He said the government’s seabed and foreshore policy was in the best interests of all New Zealanders because it secured traditional rights of public access while also acknowledging Maori customary interests.
“It seeks to establish a basis on which we can move forward together in the spirit of the Treaty of Waitangi as one nation but two peoples.
Dr Cullen said the government was proposing a two tiered regime based around customary title and customary rights. Customary title was designed to recognise mana and ancestral connection and would carry with it only the right to be consulted on management of the relevant area.
“Customary rights are stronger and, although they do not constitute ‘ownership’as such, are property rights. They will tend to be highly specific in nature, discrete and activity based.
“To access them whanau, hapu and iwi will have to establish before the Maori Land Court that they have exercised more or less continuous usage.

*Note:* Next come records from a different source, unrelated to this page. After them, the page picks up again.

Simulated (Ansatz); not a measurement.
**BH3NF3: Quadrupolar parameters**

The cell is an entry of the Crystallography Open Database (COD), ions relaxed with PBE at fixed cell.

“They will also carry a right of veto against conflicting uses. If, for example, someone has a customary right to launch waka and someone else wants to put up a jetty which would prevent that waka-launching right being exercised, it is not unreasonable that the permission of the existing property owner would be required.
“However because customary rights can be issued only for the volumes of resource used in the past, and because fishing rights have already been provided for separately through the Waitangi fisheries settlement, only small sections of the coast will likely be affected by the proposed customary rights framework,” Dr Cullen said.